Tight end Tony Gonzalez has missed only two regular-season games in a career that stretches back to 1997. As he prepares to play his last one, he wants more pass-catchers to have a chance to avoid serious injury, too.
“The NFL has to do something to stop receivers in the open field from getting blindsided and hit in the knees,” Gonzalez recently told Peter King of TheMMQB.com. “Look what happened to Rob Gronkowski. He’s not the only one. You don’t want your stars, you don’t want anyone, to be taken out like that.”
Of course, what happened to Rob Gronkowski likely wouldn’t be protected by an expansion of the rules to protect defenseless players against being hit at or below the knee. Gronkowski had caught a pass and had taken a couple of steps before he was hit low by Browns safety T.J. Ward.
The rules could indeed change to protect players who are “blindsided” with a low hit not after choosing to run with the ball but when trying to catch it. While the NFL isn’t facing the same political, legal, and existential pressure to protect the ligaments within knees as the league currently confronts when it comes to protecting the brains within skulls, careers can be ended or limited by a low hit that comes when a player isn’t ready for it.

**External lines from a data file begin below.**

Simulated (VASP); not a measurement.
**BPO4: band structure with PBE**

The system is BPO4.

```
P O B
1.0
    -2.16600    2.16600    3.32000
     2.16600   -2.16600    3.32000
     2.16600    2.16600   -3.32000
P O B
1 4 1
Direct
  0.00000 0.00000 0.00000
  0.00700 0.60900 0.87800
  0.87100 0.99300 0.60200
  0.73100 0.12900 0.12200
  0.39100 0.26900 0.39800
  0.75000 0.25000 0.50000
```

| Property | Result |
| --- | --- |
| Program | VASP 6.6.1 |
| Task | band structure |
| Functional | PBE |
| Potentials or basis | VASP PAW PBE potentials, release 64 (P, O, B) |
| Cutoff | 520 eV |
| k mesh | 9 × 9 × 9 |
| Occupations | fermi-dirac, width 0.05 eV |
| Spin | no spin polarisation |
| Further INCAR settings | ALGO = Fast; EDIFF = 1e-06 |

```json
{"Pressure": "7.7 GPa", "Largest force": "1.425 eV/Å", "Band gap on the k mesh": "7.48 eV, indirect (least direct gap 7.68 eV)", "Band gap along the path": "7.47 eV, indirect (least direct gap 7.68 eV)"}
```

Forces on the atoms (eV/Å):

The goal of the low hit in football is to give the smaller player a way to knock down a larger player. For large players who are truly defenseless as the NFL has defined the term, it should be easier to knock them down because they aren’t bracing for the blow. It therefore makes sense to create a strike zone that protects two of the most important body parts for any pro athlete — the joints that help their legs move and the organ that instructs them to.